Long ago, in the East, the harp was born: a bow and five strings embraced by human hands... Persia, Egypt, Greece, Celtic culture and Asia were its cradle. The Taoist tale of Peiwoh reveals the mystery of art as a magical process, and tells us how once, long ago, artistic creation was experienced as a sacred act. This metaphor of the harp teaches that each of us can be transformed into a tree and become a harp, an instrument, allowing music to fill our body and our soul. In Zen philosophy, the sense of emptiness is fundamental if we are to fill ourselves afresh with life; before we can breathe in fresh air, we must expel the air we have in our lungs; thus, emptying ourselves like the harpist Peiwoh, we can fill our being with new air, with music which flows through us as if we were the strings of a harp, vibrating to the sweet breath of a breeze, becoming an aeolian harp, the harp of the wind.

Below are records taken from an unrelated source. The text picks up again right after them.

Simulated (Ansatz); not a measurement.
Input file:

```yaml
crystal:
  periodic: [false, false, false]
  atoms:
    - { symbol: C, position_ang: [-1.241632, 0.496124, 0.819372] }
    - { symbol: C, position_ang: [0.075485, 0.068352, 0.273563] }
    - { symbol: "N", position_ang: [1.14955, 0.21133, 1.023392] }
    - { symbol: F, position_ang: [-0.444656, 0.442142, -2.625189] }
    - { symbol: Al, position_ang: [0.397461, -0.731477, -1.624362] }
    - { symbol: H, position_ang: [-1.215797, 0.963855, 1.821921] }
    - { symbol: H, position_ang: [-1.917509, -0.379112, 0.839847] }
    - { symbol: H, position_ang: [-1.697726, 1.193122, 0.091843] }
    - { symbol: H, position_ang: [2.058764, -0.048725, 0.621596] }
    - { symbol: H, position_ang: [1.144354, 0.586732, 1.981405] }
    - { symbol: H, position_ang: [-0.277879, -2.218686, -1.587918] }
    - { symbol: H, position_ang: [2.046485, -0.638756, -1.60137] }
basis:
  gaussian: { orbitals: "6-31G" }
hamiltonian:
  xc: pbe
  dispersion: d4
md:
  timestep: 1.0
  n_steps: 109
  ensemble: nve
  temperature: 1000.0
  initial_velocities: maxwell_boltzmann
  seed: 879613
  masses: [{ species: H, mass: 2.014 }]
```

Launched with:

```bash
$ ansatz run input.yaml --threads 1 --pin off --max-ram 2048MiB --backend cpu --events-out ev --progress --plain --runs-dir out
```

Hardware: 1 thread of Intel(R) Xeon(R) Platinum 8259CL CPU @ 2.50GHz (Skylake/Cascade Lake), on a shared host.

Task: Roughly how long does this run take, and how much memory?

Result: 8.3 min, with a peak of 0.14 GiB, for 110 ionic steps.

Peiwoh represents a breathing-in of various traditions which have helped me to create and give expression to my musical world, and one of the sources on which I have drawn most deeply is early music and the art of improvisation: an infinite source of inspiration. From the time that I began to compose and sing songs, it became more and more natural to me to accompany myself on the triple harp, and I was fascinated by the depth and subtlety of the Italian Baroque harp. It has a rich, enveloping sonority which is unlike that of any other harp. Although originating in the Baroque period, it has a very modern, richly chromatic sound palette which is ideally suited to the spirit of my songs, gently caressing the voice without ever overpowering it. There are moments on the album when we hear a small Gothic harp, with its warm, remote and yet direct sound; and the most ancient of them all is a Celtic harp, with its magical, ancestral sounds. I am grateful to Rainer Thurau and Franz Reschenhofer for their great creative skill, which has enabled me to share and forge new paths and experiences with these wonderful instruments. Another of my sources of inspiration is traditional music, with its close links to early music! Nor can I forget my early, long apprenticeship in the world of Classical and Romantic music.
Peiwoh brings together the various languages, colours and sounds that I heard as a child growing up in Switzerland, at home with my parents, friends and other musicians. And each of them expresses and encapsulates a different part of myself. Each language has its own rhythm and melody, which it modulates in its own distinct way, influencing and inspiring the character and style of the song. Poetry is one of the essential aspects of this musical journey. Thank you, David Escamilla, for the discovery of your poetry and the legend of Peiwoh in Jardí de Silencis.
Peiwoh leads us to the process of maturing, which has sometimes been painful and dramatic: life contains within it “little deaths”, as in the poem by García Lorca, Song of the little death. In his short but intense poem My heart, die or sing, Juan Ramón Jiménez shows how music and life overcome fear, giving us the courage to walk on, as if our awareness of the proximity of death gave us a heightened awareness of life and its infinite possibilities. And there are also the distant echoes of a “silent music”, an almost imperceptible music which, in the depths of night, mingles with nature. It is then that music embraces silence and the two are entwined like lovers.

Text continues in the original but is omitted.